Kinematics: 1-D Motion Problem with Inclined Surface - Solving for Distance

[tascja]

Homework Statement

A skier is gliding along at 3.37m/s on horizontal, frictionless snow. He suddenly starts down a 22.7(degree) incline. His speed at the bottom is 19.2m/s. What is the length of the incline?

Homework Equations

Vf^2 = Vi^2 + 2ad

The Attempt at a Solution

d = ?
Vi = 3.37 m/s
Vf = 19.2m/s
a = -9.8m/s^s


(19.2)^2 = (3.37)^2 + 2(-9.8)d
d = 18.2 m

I was wondering if this is the correct way to approach a question like this, and also why do they give the angle of the incline?

 

[Stovebolt]

Think about the direction of acceleration due to gravity. Compare this to the direction the skier is moving - they are not the same. You will need to take the component of acceleration in his direction.

 

[tascja]

I think understand what you mean, like the skier is moving down on an angle of 22.7(deg) but gravity acts straight down... only thing is that we havnt learned that yet in this class, ill give it a shot but I am wondering if there is possibly another way to do it??

 

[Stovebolt]

You're on the right track.

There really isn't any other way to do this than to divide the acceleration due to gravity into components - one component in the direction the skier is traveling, the other perpendicular to this. Since there is no friction, you will not need to use the perpendicular component of the force.

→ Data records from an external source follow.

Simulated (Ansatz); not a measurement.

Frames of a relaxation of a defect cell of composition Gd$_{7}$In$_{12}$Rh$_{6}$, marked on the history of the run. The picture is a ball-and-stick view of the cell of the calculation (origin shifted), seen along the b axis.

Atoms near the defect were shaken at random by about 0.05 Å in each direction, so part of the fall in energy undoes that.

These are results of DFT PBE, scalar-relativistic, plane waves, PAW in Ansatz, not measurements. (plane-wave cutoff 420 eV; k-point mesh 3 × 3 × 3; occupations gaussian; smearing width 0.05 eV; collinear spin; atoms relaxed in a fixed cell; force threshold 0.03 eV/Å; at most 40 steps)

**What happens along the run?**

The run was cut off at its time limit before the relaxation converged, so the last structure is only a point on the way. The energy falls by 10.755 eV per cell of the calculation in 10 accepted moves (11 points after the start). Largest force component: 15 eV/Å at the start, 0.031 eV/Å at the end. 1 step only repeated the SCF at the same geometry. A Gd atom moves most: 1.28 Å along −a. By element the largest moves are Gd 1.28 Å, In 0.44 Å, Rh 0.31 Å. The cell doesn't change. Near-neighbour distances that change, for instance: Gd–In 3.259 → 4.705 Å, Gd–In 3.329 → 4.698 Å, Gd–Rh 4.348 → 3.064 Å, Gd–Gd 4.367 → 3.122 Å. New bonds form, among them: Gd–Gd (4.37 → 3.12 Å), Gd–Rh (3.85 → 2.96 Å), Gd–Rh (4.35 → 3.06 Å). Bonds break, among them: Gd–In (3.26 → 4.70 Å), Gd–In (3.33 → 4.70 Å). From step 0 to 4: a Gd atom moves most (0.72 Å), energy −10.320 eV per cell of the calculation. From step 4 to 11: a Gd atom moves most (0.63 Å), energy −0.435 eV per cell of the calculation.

Make sure you draw out a diagram. It will help you to avoid confusion.

The best way to do this is to use trigonometric functions (sine, cosine, or tangent, depending on what is appropriate for the component you are looking for).

 

[tascja]

so when i do this, i still don't end up with the right answer, so ill show all my steps and someone can correct me if I am wrong:

3.37m/s
_______
|\ * angle: (90-22.7) = 67.3 deg
| \
|*\
| \ x
| \
| \
| \
v \______ 19.2 m/s
9.8m/s^2

so using: cos(*) = 9.8 m/s^2 / x
x = 25.3978 m/s^2

Then: Vf^2 = Vi^2 + 2ad
(19.2)^2 = (3.37)^2 + 2(25.3978)(d)
d = 7.03m
Therefore the length of the incline is 7.03m

 

[tascja]

sorry the attempt at a drawing didnt come out so nice .. lol

 

[LowlyPion]

I think it's easier to consider that the component of acceleration down the plane is given by g*sin22.7°.

That means that for the a in the expression you want to use that it would be 9.8*(.386)

 

[talaroue]

I was in the same boat as you I wasn't shown how to work the acceleration components but I had to use it. What I did was I found the acceleration components for the x and y direction. The used this equation... delta Y= final velocity^2 - inital velocity^2/(2*acceleration component for y) then i did the same for the x direction just using the x component. Then I justed used delta x^2 +delta y^2= hypotnese^2. Then i got the right awnser.

How would I find how long it takes him to reach the bottom?

 

[LowlyPion]

I was in the same boat as you I wasn't shown how to work the acceleration components but I had to use it. What I did was I found the acceleration components for the x and y direction. The used this equation... delta Y= final velocity^2 - inital velocity^2/(2*acceleration component for y) then i did the same for the x direction just using the x component. Then I justed used delta x^2 +delta y^2= hypotnese^2. Then i got the right awnser.

How would I find how long it takes him to reach the bottom?

Welcome to PF.

You should know what the acceleration is, and you should know the distance, so how would you relate distance, acceleration and time?

 

[Lopina]

Well, I'd solve it this way

\frac{mv_{1}^{2}}{2}+mgh=\frac{mv_{2}^{2}}{2}

\frac{v_{1}^{2}}{2}+gh=\frac{v_{2}^{2}}{2}

h=\frac{v_{2}^{2}-v_{1}^{2}}{2g}

d=\frac{h}{sin(\alpha)}

 

[talaroue]

What acceleration do I use though? Since its on an angle moving in the x direction would I use the 9.8cos(angle) as my acceleration?

 

[talaroue]

nvm I use the acceleration that is parellel with the slope so in this case it is the acceleration y component! If anyone is having problems I will send you my work via pm or email.